On April 6, 1987, all eyes in the world of sports were supposed to be on the fight to end all fights: Marvelous Marvin Hagler vs. “Sugar” Ray Leonard. In this pre-Internet era, ABC’s award-winning news program Nightline with Ted Koppel was devoting its broadcast to that epic long-awaited encounter, but first they needed to kill some time. It was the fortieth anniversary of the date Jackie Robinson broke baseball’s color line and desegregated the sport, so they decided to produce what host Ted Koppel called a “wet kiss” to Robinson and his memory: something gauzy, soft-focused and without edges. But their first guest, Jackie Robinson’s widow Rachel, was someone who hadn’t lived a gauzy, soft-focused life. A woman who never feared telling inconvenient truths, she said that Jackie, if alive, would feel a great disappointment at how little progress baseball has made over the last forty years in breaking the still existing color barriers that prevented African-American advancement toward management and front office positions.
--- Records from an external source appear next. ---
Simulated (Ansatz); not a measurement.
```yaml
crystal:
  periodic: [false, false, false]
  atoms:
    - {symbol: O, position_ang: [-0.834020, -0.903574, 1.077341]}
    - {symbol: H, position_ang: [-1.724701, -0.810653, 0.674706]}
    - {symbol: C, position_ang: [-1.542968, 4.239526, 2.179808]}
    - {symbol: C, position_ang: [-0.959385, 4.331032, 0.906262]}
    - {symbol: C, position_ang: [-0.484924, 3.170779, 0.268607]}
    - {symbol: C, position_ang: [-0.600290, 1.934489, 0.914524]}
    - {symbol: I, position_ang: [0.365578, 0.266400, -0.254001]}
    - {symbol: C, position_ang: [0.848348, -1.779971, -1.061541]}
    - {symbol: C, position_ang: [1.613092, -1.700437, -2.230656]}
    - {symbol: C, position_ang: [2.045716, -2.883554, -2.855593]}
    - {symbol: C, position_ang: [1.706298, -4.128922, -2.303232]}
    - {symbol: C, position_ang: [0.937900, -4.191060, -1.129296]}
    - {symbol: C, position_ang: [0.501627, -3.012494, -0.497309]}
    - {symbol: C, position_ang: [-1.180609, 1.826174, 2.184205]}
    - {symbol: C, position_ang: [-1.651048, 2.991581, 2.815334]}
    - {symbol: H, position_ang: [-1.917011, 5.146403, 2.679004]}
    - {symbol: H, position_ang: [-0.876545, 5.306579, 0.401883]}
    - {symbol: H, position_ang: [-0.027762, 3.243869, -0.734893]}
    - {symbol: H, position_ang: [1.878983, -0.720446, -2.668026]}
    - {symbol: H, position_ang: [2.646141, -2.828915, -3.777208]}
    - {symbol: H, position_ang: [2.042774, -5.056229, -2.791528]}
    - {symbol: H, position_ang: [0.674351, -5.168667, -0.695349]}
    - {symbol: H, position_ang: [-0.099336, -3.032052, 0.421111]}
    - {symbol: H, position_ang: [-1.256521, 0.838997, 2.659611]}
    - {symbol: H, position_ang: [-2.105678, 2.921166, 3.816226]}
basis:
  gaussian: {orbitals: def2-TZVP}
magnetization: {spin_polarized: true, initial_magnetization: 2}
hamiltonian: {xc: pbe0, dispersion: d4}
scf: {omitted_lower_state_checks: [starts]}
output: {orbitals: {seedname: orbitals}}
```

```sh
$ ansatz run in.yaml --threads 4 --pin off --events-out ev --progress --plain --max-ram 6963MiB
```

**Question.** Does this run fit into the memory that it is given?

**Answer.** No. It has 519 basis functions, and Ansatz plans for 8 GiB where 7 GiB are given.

Koppel decided on the spot to keep that line of thought alive in his next segment with the Los Angeles Dodgers General Manager Al Campanis, who was also a former roommate and close friend of Robinson. After the next several minutes, Hagler-Leonard would officially be the second most memorable sports story from that evening.
Koppel asked Campanis “to peel it away a little bit. Just tell me, why do you think it is? Is there still that much prejudice in baseball today?”
Campanis answered, “No, I don’t believe it’s prejudice. I truly believe that [African-Americans] may not have some of the necessities to be a field manager or perhaps a general manager.” He later tried to prove his point by arguing that the reason there weren’t more African-American catchers, pitchers or quarterbacks in football was that these were thinking positions. He then added with a big smile on his face, for reasons that still aren’t clear, “Why are black men, or black people, not good swimmers? Because they don’t have the buoyancy.”
In the aftermath, Frank Robinson, baseball Hall of Famer and its first African-American manager, summed up the feelings of many when he said, “Baseball has been hiding this ugly prejudice for years—that black aren’t smart enough to be managers or third-base coaches or part of the front office. There’s a belief that they’re fine when it comes to the physical part of the game, but if it involves brains they just can’t handle it. Al Campanis made people finally understand what goes on behind closed doors: that there is racism in baseball.”
The furor that erupted resulted in Campanis’s immediate firing and a bounty of promises about change coming to the national pastime. But the promises were miles wide and an inch deep. Since 1987, baseball has hired five African-American general managers, but only two, Kenny Williams of the Chicago White Sox and Michael Hill of the Miami Marlins, have lasted longer than one season. There have been several prominent African-American field managers, from two-time World Series winner Cito Gaston to multiple-time Manager of the Year winner Dusty Baker, and the man who has guided the Texas Rangers to the last two World Series, Ron Washington. But the number of hires has been few and far between since Campanis “peeled it back a little bit” and Frank Robinson said that “there is racism in baseball.” Today, Washington and Baker are the sport’s only African-American managers. The most lasting change is that people in Campanis’s executive position are now far more polished and far more careful and have become, like a twenty-first-century politician, experts on being interviewed and saying absolutely nothing of substance. The Campanis lesson for Major League Baseball hasn’t been to take on racism in the sport but to find executives who can smile for the camera and talk a cat out of a tree.